The sun is nowhere near up when I’m woken by the sound of plummeting ducks. This morning, for some reason, the mallards and bufflehead that normally feed and fight over and poke around what we’ve come to call “the duck pond” have decided to relocate a little ways up the hill to “the house pond.”
They come in pair by pair, doing an orbit or two silhouetted against the predawn sky, then seem to reach consensus and flip on the brakes. From that point on, their arrival is not so much a descent as it is a plummet, and they hit the water with the angle, velocity and grace of someone falling down the stairs.
But they seem unfazed by the landing and quickly join the quacking chorus of complaints – or maybe it’s gossip – the moment the water has rolled off their backs. Maybe they’re complaining about the other ducks (“This place was great before it got so crowded”); maybe just admonishing the others to leave them some frogs.
The frogs – oh, the frogs are deafening at night. What with incessant rain overflowing the pond by the Danger House (“Oh look – more danger!”), the tiny, omnipresent, green and yellow croakers are everywhere, and as the evening falls, the chorus swells to an unvarying wall of sound. It’s Noah-meets-the-Ten-Commandments, and there is water everywhere, everywhere, and more from the sky every day. But it comes in spates, and we’ve had plenty of blue sky, with sunrise-glinted mountains and duck-plummet-interspersed pre-dawn morning stars.
The beauty and intense, pent-up, irrepressible forces of life and nature here feel ready to explode. Orchard grass and alfalfa are stretching their legs in the pastures, and the willows are already green. It’s the sort of thing that makes you go back to Annie Dillard, just to find words that capture the messy but jubilant we’ve-done-this-before utter exuberance of life reawakening in the spring.

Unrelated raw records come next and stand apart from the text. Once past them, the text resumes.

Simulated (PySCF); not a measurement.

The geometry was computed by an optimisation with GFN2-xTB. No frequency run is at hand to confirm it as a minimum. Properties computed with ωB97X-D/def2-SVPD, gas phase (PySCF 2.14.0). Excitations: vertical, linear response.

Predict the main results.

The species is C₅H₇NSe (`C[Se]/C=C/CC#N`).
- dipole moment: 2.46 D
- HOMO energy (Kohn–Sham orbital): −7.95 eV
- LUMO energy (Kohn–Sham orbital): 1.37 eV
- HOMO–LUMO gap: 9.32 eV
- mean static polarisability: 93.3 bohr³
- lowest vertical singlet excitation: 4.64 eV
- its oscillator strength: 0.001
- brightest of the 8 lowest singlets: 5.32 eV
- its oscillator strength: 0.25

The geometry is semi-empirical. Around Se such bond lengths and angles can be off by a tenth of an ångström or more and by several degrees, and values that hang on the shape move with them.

Not everything’s hopping yet – last month’s chestnuts are still sleeping, dreaming of summer, I suppose, but the apricot, peach and plums we put in by the lane are starting to push buds and have a look around at their new digs. My one must-do during this trip was to put up fencing to protect them before the deer got wind of those buds and nibbled them back to the roots.
The deer have been around less this winter and spring – Mark tells me that the coyote family up in the woods north of here has made our lane and east pastures a part of their nightly circuit – but, well, we don’t want to count too much on the charity of carnivorous neighbors. Besides, I think the coyotes are just checking out the barn, lured by the “Eat me! Eat me!” little bleatings of Mark’s baby goats, and trying to figure out how the heck to get past all that fencing he’s put up to discourage them.
But the fruit trees: they’re all fenced now, thanks to the skill and grace of the Houston family. That’s a story though: I met Adam Houston on a flight down to Punta Arenas last year – he’s an east-coast undergrad and was taking a winter-break jaunt to visit his sister working in Tierra del Fuego. We got to talking and found some surprising common ground: his family was in Seattle, and he knew a lot more about permaculture and sustainable farming than I did. He’d even spent a summer as an intern on a farm not far from here. So we exchanged email and promised to try and cross paths some time when we were both back out this way.
It just so happened that this past week was spring break, so Adam and his parents Jennifer and Andy made the drive out from Seattle for a tour of the farm. But they’d also brought work gloves and insisted that they couldn’t leave without helping at least a little. And they meant it. As I said, fencing the fruit trees was my one real “to do” for this trip, and I’d already damaged myself just a little bit that morning trying to do it on my own (6×100-foot roll of welded wire fence: 1, Pablo: 0). So who was I to turn away an earnest offer from such kind, charming and skilled company?
This has been a pattern around the farm: everywhere we turn, we are embraced by the kindness, skill and wisdom of total strangers who help us get through whatever task we’ve inadvisedly launched into on our own. Maybe they’re just taking pity on us, but I like to think that when they come out and walk the farm, when they hear me rattling on like a little kid about our hopes and dreams for the place, that maybe they get it, that they see it too, and want to help shepherd us on our way. Or maybe they just want to see if I’m really serious about calling this place “Duck Plummet Farm.”